Turkey seeks behind-scene role in NATO coalition
By DESMOND BUTLER, Associated Press
Sep 14, 2014 4:56 AM CDT
In this Thursday, Sept. 11, 2014 photo released by the Turkish Presidency Press Office, Turkish President Recep Tayyip Erdogan, right, speaks with top army commanders in Ankara, Turkey. Turkey is the big Muslim power that sits atop raging conflicts in Iraq and Syria, so it might be expected to take...   (Associated Press)

ISTANBUL (AP) — Turkey is the big Muslim power that sits atop raging conflicts in Iraq and Syria, so it might be expected to take a leading role in the NATO coalition announced this month to take on the Islamic State group.

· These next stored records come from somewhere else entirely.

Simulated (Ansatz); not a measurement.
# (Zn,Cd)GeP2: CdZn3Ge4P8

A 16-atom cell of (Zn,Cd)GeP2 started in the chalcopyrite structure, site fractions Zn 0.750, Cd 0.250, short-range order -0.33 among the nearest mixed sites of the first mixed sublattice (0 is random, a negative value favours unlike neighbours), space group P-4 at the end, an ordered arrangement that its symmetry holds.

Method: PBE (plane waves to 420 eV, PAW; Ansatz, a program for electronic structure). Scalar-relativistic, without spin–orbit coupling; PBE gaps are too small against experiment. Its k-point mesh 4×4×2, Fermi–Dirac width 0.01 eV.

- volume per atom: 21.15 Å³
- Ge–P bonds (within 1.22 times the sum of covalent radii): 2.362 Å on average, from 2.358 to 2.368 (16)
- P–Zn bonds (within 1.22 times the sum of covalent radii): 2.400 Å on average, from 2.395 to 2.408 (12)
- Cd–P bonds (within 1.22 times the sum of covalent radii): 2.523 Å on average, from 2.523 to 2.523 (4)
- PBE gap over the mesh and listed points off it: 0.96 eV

Instead it has told allies that it will stay quietly behind the scenes, keeping its soldiers out of combat operations and even declining to allow NATO to use its bases or territories to launch air attacks.

The reticence has roots in two dilemmas: the Islamic State group holds dozens of Turkish hostages, including diplomats, and Turkey is wary of boosting its rebellious Kurdish minority in the battle against Islamic State group enemies in Iraq.

Turkey's position is complicated by its eagerness to uproot the Syrian regime of Bashar Assad, which led to tolerance of anti-Assad Islamist fighters taking refuge on its side of the Syrian border — and may have given the Islamic State group some breathing room in Turkey. More recently, it has been forced to confront the threat that the group posed.

Western concerns that Turkey was tacitly tolerating the Islamic State group have been allayed by Turkey's strong statements of condemnation of the group and steps to rein it in, including kicking out suspected Islamic State group sympathizers.

But while expressing public support for Turkey, NATO allies are quietly saying they would like more action from their ally.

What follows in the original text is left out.